Crypto is breaking the Google-Amazon-Apple monopoly on user data
Blockchain is undermining Big Tech companies and cloud providers, particularly when it comes to the Internet of Things.
For decades, banks and insurance firms employed the same mostly static but highly profitable and centralized business models. Also for decades, Big Tech firms such as Facebook, Microsoft, Amazon, Apple and Google have monopolized user data for their profit. However, blockchain projects could significantly challenge Big Tech’s grip on user data.

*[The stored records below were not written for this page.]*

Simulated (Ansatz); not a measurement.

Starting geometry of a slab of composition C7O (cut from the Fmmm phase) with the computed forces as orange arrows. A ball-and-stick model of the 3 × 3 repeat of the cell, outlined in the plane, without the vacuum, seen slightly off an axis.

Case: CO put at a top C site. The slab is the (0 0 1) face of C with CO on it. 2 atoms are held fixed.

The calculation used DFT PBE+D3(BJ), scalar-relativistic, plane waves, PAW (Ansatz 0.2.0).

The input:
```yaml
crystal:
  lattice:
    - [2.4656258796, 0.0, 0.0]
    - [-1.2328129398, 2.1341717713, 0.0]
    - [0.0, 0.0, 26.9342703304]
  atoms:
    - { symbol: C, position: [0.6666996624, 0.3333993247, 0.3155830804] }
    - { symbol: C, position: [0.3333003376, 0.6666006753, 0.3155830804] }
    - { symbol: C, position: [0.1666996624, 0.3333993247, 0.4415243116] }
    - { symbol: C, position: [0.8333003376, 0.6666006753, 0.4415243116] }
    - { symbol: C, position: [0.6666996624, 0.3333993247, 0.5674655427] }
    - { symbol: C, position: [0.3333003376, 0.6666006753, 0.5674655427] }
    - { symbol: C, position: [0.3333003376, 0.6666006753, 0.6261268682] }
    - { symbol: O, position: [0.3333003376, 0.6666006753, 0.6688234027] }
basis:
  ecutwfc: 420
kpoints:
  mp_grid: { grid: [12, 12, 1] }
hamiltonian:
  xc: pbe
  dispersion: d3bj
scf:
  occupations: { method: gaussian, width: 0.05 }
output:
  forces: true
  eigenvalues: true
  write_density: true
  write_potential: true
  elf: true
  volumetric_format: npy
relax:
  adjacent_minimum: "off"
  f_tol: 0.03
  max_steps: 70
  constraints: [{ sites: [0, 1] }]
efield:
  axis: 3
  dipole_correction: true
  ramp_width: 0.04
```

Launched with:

In 2015, the future of money was at the forefront of financial experts’ minds at the World Economic Forum in Davos. There, they started to seriously focus on the challenges presented by the rise of Bitcoin digital assets and fintech. The world of finance began to realize that new technologies were upending everything in the sector, from savings to trading to making payments and cross-border and peer-to-peer transactions.
Then in the summer of 2020 came the decentralized finance (DeFi) renaissance. After a couple of years of seeing an extraordinary rise in this new concept, the machine economy started to take center stage and concern over who should own the world’s new greatest commodity, data.
Thanks to blockchain, we have DeFi, SocialFi, GameFi and a new emerging asset category: machine financialization (MachineFi), or the decentralized machine economy. It enables the owners of the billions of internet-connected devices worldwide to monetize them and developers to build decentralized applications (DApps) that draw device data for monetization.
Big Tech has built trillion-dollar empires selling user data. Blockchain can change that by democratizing the data and machine economy.
Historically, machine economies have failed to garner traction due to the infrastructure and capital requirements needed to operationalize them. Blockchain changes that by providing users, businesses and developers with an end-to-end solution to distribute, orchestrate and monetize large numbers of smart devices as part of a unified machine network.
There are currently more than 50 blockchain projects related to the Internet of Things (IoT). There are also several traditional tech companies — such as IBM, Azure, Samsung, Apple, Google and Amazon — that are combining IoT and blockchain to power the burgeoning machine economy.